I had a camp for a while there, Painter Camp, and you would drive by these stone people. After a while, I started to anthropomorphize these stone figures. Why were they standing on the hillside? But then, I started to identify with them. I, too, was unable to move. I was unable to change. Was I, then, meant to just passively live the life I had been dealt, that I had locked myself into?
Then my vision got larger. Are we all not men of stone. Static. Unchanging. Afraid to live happily and to our potential. In fact, StoneMan is, to me, about the human condition and our fear of change. We are all men of stone; afraid to exercise the power we have to change, to do better. We are frozen, hiding behind our barricades.
I wrote this lyric, however, after the terrible tragedy in Parkland, Florida. After years of such tragedies, I imagined our country as one giant shooting gallery. I thought of America as one huge bloody carnival. I began to imagine the seedy side of the county fair, of the traveling carnival… The shooting gallery, the scary clowns, the houses of horror, the terror of thrill rides…

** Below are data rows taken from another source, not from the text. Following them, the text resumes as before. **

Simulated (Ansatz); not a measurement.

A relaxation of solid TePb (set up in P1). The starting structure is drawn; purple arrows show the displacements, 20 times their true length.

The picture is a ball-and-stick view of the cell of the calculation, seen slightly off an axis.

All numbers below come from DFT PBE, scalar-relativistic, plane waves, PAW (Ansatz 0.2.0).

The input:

I meant not to diminish the suffering of the victims of that horrific event. Instead, upon hearing the news, I knew nothing would ever change. This song decries the fact that we have a real problem that nobody will do anything about. So, I figured, if nothing was going to be done, then people should just load up and “come on down!” The song is sung from the perspective of a man trying to get his date to loosen up and “come on down to Parkland!”
Steve did a great solid on this piece by imagining it as a country rock song. Taking a horrible idea and making it as uptempo and peppy as possible, masking tragedy in a cheery, country-rock format. I remember listening to his opening piano refrain when he first played it… music as commentary, done beautifully.